First, there was Copernicus. Then, Galileo. Eventually Madonna. Now comes Dr. Terenzi: astronomer, pop star, visiona...

May 2, 2004
Outside Magazine
Out Front, Fall 1998

"I Have to Be ... Fiorella"
First, there was Copernicus. Then, Galileo. Eventually Madonna. Now comes Dr. Terenzi: astronomer, pop star, visionary.
By Amy Goldwasser

"We are not communicating with celestial objects," says Dr. Fiorella Terenzi, astrophysicist, "and we should be. Looking up to the sky, we can learn about planets and quasars and black holes, but at the same time, I would like people to be transported in the beauty, in the wonder of the universe. The year 2000 is high time we start doing science in a more joyful — and more serious — way."

If anyone does science differently, it is the self-proclaimed "Fiorella, from Milano!" Known primarily for her work converting radio waves from galaxies into sound, she has also put her ideas into a book, Heavenly Knowledge; cut records with the celestially hip Thomas Dolby and the late Timothy Leary; and, this summer, joined jazzman Ornette Coleman on his European tour. (At the Grammys, the home-schooled boys of the rock group Hanson asked her to be their astronomy tutor; she's pretty busy right now, but considering the offer.) Fiorella is a fusion of brainy and busty, sporting with equal ëlan a doctorate in physics and strappy sandals. One of her theories: "I would say that the universe is a sexy enchantress." We would say that Fiorella Terenzi is what every Bond girl should be — Pussy Galore, Ph.D. — or, better yet, Agent Scully with a sex life.

Fiorella on the science of stargazing:

"What we have now, all the time, is a tendency to quantify the universe, reduce it to a number. And there is, you know, particularly for male scientists, this drive to possess the celestial object: This galaxy is mine. They need to dominate the universe. There is a growing campaign, especially among women scientists, in which we want to try to dialogue — to converse with the universe — as well as study it."
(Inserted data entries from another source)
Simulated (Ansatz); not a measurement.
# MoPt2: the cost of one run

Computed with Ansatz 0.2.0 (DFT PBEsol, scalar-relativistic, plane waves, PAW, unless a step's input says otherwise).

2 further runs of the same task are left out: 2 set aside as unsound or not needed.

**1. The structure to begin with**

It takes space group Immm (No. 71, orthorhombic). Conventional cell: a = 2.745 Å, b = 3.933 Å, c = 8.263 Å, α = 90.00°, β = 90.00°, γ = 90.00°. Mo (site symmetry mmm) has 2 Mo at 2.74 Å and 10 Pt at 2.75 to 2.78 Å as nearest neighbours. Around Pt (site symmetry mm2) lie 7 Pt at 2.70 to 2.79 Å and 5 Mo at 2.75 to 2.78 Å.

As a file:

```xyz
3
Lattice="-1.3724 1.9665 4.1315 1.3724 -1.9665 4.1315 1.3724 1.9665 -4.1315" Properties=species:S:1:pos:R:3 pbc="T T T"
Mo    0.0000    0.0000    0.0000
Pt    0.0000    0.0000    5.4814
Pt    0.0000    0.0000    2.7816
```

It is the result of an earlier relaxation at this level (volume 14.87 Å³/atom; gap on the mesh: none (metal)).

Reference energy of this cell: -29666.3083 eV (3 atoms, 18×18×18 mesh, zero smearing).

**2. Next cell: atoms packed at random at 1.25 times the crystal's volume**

Fiorella on eroticism in her book:

"I said no to the stereotype of the sexless scientist — it is more strong to be able to express yourself sexually. Who can claim that sexuality does not go with science? If it is nighttime and I'm by myself in a gigantic observatory, facing Orion, it triggers some fantasy. How galaxies trust each other is a metaphor for relationships. So bright, so self-fulfilling."

Fiorella on millennial paranoia about Earth-aimed asteroids, comets, aliens, and the like:

"If people believe in life on Mars, it's probably because there is a need to look for a different kind of information-sharing, a need for education. All interest in astrology, [the] paranormal, asteroid and comet collision, what you can call maybe pop science — and for some scientists is such a negative word — for me, is a sign to keep on doing what I'm doing. If there is some scientific misconception that people want to believe, I can inform them properly."

Fiorella on wanting to believe:

"I do like The X-Files. You see, all of this reflects a new need in people. I think we are moving away from this materialistic universe and this society."

Fiorella on the future:

"New issues are coming out. You go forward, you cannot go backward. I think we have had some fantastic landmarks. And also, we are really at a point where, if we do not pay attention to the way we pollute our planet, definitely we are going to have a catastrophic ... destiny."

Fiorella on how old she is:

"You want the real age? I like to say I am one Saturnian year old."

Fiorella on one part of the epigraph to Heavenly Knowledge ("I would repaint the celestial vault with an equal number of female and male constellations."):

"The night sky is predominantly male. Only four of 88 constellations are female, and we all know what kind of passive humans they are. There is the virgin, and one who is somehow sacrificed on a rock, and one who gives up her hair for a man."

Fiorella on another part of the epigraph to Heavenly Knowledge ("It is to all women, cast into silence and shadow throughout these centuries of scientific and astronomical discovery, that I dedicate this book."):

"I see more women — in science, in investment, in sports, in music — all coming up with their own programs, new research to help them in being more focused on what they can do. We are multitalented, multidisciplinary now — a businesswoman is a runner and a teacher and a bass player — which means we are breaking up the stereotype. No more 'You are an astrophysicist, period.' In my case, you cannot take off science or music, or I am half. I need to use all the instruments that I have to be ... Fiorella."

Fiorella on aspirations:

"I would like to be a mission specialist for the space shuttle. It would be nice. And maybe get my Grammy award while I'm up there."